The master data file of the OSF-reproducibilty project contained 167 studies with replication results for 99 studies.   57 studies were classified as social studies. However, this classification used a broad definition of social psychology that included personality psychology and developmental psychology. It included six articles published in the personality section of the Journal of Personality and Social Psychology. As each section functions essentially like an independent journal, I excluded all studies from this section. The file also contained two independent replications of two experiments (experiment 5 and 7) in Albarracín et al. (2008; DOI: 10.1037/a0012833). As the main sampling strategy was to select the last study of each article, I only included Study 7 in the analysis (Study 5 did not replicate, p = .77). Thus, my selection did not lower the rate of successful replications. There were also two independent replications of the same result in Bressan and Stranieri (2008). Both replications produced non-significant results (p = .63, p = .75). I selected the replication study with the larger sample (N = 318 vs. 259). I also excluded two studies that were not independent replications. Rule and Ambady (2008) examined the correlation between facial features and success of CEOs. The replication study had new raters to rate the faces, but used the same faces. Heine, Buchtel, and Norenzayan (2008) examined correlates of conscientiousness across nations and the replication study examined the same relationship across the same set of nations. I also excluded replications of non-significant results because non-significant results provide ambiguous information and cannot be interpreted as evidence for the null-hypothesis. For this reason, it is not clear how the results of a replication study should be interpreted. Two underpowered studies could easily produce consistent results that are both type-II errors. For this reason, I excluded Ranganath and Nosek (2008) and Eastwick and Finkel (2008). The final sample consisted of 38 articles.

I first conducted a post-hoc-power analysis of the reported original results. Test statistics were first converted into two-tailed p-values and two-tailed p-values were converted into absolute z-scores using the formula (1 – norm.inverse(1-p/2). Post-hoc power was estimated by fitting the observed z-scores to predicted z-scores with a mixed-power model with three parameters (Brunner & Schimmack, in preparation).

Estimated power was 35%. This finding reflects the typical finding that reported results are a biased sample of studies that produced significant results, whereas non-significant results are not submitted for publication. Based on this estimate, one would expect that only 35% of the 38 findings (k = 13) would produce a significant result in an exact replication study with the same design and sample size.

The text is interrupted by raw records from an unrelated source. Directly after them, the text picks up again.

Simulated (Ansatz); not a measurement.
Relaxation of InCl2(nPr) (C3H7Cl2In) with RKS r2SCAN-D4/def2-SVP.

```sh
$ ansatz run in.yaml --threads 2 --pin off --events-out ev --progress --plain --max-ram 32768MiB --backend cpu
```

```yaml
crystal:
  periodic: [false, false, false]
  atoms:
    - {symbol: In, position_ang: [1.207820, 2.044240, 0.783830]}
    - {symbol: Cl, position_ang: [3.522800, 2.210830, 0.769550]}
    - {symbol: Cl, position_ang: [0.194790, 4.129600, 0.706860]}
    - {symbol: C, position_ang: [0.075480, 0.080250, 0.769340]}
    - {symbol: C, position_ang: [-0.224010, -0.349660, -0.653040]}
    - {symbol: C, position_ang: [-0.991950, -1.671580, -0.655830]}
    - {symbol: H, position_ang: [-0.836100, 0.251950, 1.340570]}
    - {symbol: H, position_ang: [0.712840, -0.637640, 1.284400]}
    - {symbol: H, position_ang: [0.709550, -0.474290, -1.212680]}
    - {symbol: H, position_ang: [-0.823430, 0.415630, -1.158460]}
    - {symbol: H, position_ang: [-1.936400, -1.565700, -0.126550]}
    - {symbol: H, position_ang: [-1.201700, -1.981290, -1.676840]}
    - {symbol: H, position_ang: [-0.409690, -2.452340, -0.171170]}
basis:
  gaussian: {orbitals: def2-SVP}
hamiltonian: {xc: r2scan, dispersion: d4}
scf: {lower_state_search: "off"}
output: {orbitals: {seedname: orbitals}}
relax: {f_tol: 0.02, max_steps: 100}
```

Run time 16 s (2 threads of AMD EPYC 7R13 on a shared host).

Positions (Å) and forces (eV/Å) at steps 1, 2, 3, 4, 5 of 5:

PHP-Curve OSF-REP-Social-Original

The Figure visualizes the discrepancy between observed z-scores and the success rate in the original studies. Evidently, the distribution is truncated and the mode of the curve (it’s highest point) is projected to be on the left side of the significance criterion (z = 1.96, p = .05 (two-tailed)). Given the absence of reliable data in the range from 0 to 1.96, the data make it impossible to estimate the exact distribution in this region, but the step decline of z-scores on the right side of the significance criterion suggests that many of the significant results achieved significance only with the help of inflated observed effect sizes. As sampling error is random, these results will not replicate again in a replication study.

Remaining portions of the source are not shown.